School locks disabled again
Published 6:24 pm Tuesday, June 25, 2019
CARRSVILLE
First they were in. Then they were out. Then they were back in. Now, they’re out again.
Such is the latest development in Isle of Wight County Schools’ efforts to equip its schools with door locks that were first purchased and installed in 2018, but removed later that year when the locks were found to be potentially in violation of state fire codes. In March 2019, IWCS had received the OK from Art Berkley, the county’s director of inspections, to reinstall the locks at Carrsville Elementary School, but the division has since learned that the State Fire Marshal’s Office is once again requiring the locks to be disabled.

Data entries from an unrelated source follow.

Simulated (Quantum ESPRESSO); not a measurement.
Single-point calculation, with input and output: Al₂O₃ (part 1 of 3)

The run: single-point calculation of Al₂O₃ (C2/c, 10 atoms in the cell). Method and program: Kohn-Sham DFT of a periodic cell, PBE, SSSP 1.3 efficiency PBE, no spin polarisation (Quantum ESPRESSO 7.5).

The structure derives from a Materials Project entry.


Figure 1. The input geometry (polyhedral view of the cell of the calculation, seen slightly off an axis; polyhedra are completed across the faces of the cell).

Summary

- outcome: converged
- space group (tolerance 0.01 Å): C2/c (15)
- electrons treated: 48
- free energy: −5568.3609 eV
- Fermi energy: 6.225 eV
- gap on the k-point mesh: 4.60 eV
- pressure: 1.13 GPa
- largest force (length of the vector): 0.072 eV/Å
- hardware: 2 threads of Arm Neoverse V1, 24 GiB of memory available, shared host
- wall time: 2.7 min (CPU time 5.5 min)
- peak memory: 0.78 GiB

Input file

Lynn Briggs, director of community and media relations for IWCS, clarified that the division had not received any additional written notices from the state on this matter, but rather had been told during a meeting with representatives of the State Fire Marshal’s Office that the state considered their original notice to IWCS to still be in effect.
The locks, known as “Lockdown 1” models, are manufactured by the Michigan-based company Nightlock, and consist of an aluminum locking handle, floor plate and door plate. According to Nightlock’s website, each device, when dropped into place, can withstand force of up to 2,000 pounds on a door that opens into a room, and up to 1,600 pounds of force on a door that opens outward. The intent, according to school division officials, had been to provide each building with an added layer of security in the event of an active shooter or other lockdown scenario.
The school division purchased enough locks in 2018 to equip every building — a total of 718 doors — for a purchase price of $64,658. This money had come from roughly $820,000 in savings from school roof repairs, which the county’s Board of Supervisors had re-appropriated to IWCS earlier that year for security upgrades. However, Nightlock’s website also includes a disclaimer informing buyers that they must obtain approval from local code officials or the fire marshal before the devices can be installed and used.
As previously reported, it was this requirement that led to IWCS needing to remove the devices for the first time last year. Division personnel had checked with the county’s chief of emergency services and fire marshal, Jeff Terwilliger, but had not also checked with Berkley, whose approval — Terwilliger advised the division — was also needed. This prompted the county to require the division to remove the locks early into the 2018-2019 school year. Around this same time, the division also received an email from the Virginia Department of Education, which said the State Fire Marshal’s Office had notified the VDOE that the installation of these devices “may adversely impact the listed fire resistance of the door and any warranties in effect” and that “some of these devices may be in conflict with provisions in the Virginia Uniform Statewide Building Code (USBC) and the Statewide Fire Prevention Code (SFPC).”
However, the email also stated that “the State Fire Marshal’s Office indicates that, where these door barricade devices have been installed in school facilities, they must be removed … In some localities, the fire official is the local fire marshal. In those localities that do not have a local fire marshal, the State Fire Marshal is the fire official.”
Since Isle of Wight County has its own fire marshal, division officials, according to Briggs, had been under the impression that the situation could be resolved locally, simply by rectifying their initial oversight in not contacting Berkley. After observing a lockdown drill in March at Carrsville Elementary using the Nightlock devices, Berkley had signed off on their use at that school.
Briggs told The Tidewater News around the time the locks were reinstalled that the division planned to repeat this process with Berkley for each of its nine schools, explaining that the purpose in inviting him to observe a lockdown drill was to he could see that school personnel know how to properly use the locks and law enforcement and emergency personnel know how to release the devices in the event of an actual incident. As of April 10, the division had completed this process with Berkley and reinstalled the locks in Carrsville Elementary, Windsor Elementary and Hardy Elementary.
Briggs confirmed that as of the division’s School Board meeting on June 13, the aluminum locking handles — but not the door plates and floor plates — had been removed, which she said was all the State Fire Marshal’s Office representatives had stated the division needed to do in order to comply with the original notice.